Tuesday, July 12, 2005

Tour de France and Whine de Zorn

In general, I like Eric Zorn of the Chicago Tribune. I usually enjoy his column, even when I don't agree with it.

But he lost me today with his gripe about the Tour de France, especially his apparent annoyance with the media coverage of it.

You just had to go and pick on the one sporting event that actually prompts me to look at Sports section before tossing it into the recycle bin each morning!

Harumph.

He stuck with his argument in a later update responding to his critics.

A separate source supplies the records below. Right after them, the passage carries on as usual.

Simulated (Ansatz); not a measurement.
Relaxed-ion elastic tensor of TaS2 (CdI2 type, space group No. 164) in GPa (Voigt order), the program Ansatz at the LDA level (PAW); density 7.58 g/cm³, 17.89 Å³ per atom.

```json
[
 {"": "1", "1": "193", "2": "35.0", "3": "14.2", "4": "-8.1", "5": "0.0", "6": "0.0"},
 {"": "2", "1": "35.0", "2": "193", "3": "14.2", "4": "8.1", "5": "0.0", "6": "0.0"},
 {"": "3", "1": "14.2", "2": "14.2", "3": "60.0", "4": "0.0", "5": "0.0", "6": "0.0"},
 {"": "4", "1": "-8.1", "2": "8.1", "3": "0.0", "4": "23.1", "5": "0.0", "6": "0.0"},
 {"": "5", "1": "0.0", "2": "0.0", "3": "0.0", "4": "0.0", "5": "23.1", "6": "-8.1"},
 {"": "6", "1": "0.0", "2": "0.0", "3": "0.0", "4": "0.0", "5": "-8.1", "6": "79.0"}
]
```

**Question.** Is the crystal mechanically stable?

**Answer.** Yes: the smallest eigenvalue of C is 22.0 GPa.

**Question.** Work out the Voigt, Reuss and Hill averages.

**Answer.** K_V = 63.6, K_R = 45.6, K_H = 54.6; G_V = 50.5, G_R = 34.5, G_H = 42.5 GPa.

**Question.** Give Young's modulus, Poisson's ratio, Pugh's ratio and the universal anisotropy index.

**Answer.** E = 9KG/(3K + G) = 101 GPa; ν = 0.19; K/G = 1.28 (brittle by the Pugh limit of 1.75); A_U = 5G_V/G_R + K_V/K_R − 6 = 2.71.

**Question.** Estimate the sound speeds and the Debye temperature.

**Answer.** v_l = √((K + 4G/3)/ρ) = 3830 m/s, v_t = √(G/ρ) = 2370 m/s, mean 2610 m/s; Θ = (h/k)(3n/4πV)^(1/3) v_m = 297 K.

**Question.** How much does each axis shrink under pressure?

I mostly agree with Eric's critics on this one, although his responses were interesting. I do realize that the tour isn't going to grab everyone's attention and that's OK. I am somewhat...amused...by the notion that there is too much media coverage overwhelming poor Eric's delicate anti-tour ears. I mean really, Eric's own paper has been running one tour story in the Sports section each day.

Usually on page 9 or so.

I think the Tribune publishes more words about baseball in January than it has about the tour.

Yes, the Outdoor Life Network has gone on tour overdrive, but that is just one cable channel. I haven't seen a thing on network TV.

Eric's biggest complaint is that the race isn't structured as "one big race" but is instead "split up into a bunch of mini-races." Each stage has a winner, and fans "make a big deal" about who wins each stage, even though it is meaningless in the end.

Kind of the way that baseball playoffs are not one big game, but a series of games, and each individual game has a winner, and winning one game is "meaningless" since it doesn't necessarily mean your team will win the World Series. Right?

Eric wants each stage to start with physical time gaps, so if the leader is ten minutes ahead, that rider would get a ten minute head start. Which sounds to me like proposing that game 2 of the World Series begin with the same scores the teams had at the end of game 1.

Sorry for all the baseball analogies here, but really. I don't see the point of Eric's suggestion. He doesn't like the team aspect of it, which is exactly the reason that I enjoy it. The race is a unique combination of individual work and teamwork. Winning the tour requires both an incredible amount of individual ability and the support of a great team. The team leader must have the ability to inspire his teammates to forgo their own glory and work for him. As many have noted, Lance would not have won the tour six times in a row without a terrific team. He knows it; they know it. In today's stage, it was fascinating to watch Lance's former teammate Roberto Heras drop off the back as Lance and Team Discovery accelerated up the mountain. A few years ago, Heras was one of those team members up front, setting the pace for Lance. The man is obviously capable of riding at such a pace, so what happened? I believe one of the commentators made the point that riding the tour as a team leader is entirely different than riding it in support of a team leader.

At any rate, as of right now, the "keep the tour as it is" option on Eric's click poll is winning:
  • 10.9% - Yes, jazz it up. Make it more like one long race. (38 responses)
  • 69.9% - No, it's good the way it is. (244 responses)
  • 19.2% - I don't care a fiddler's fig about the Tour de France (67 responses)

Of course, it is early in the race, so that doesn't mean anything and the final results could change.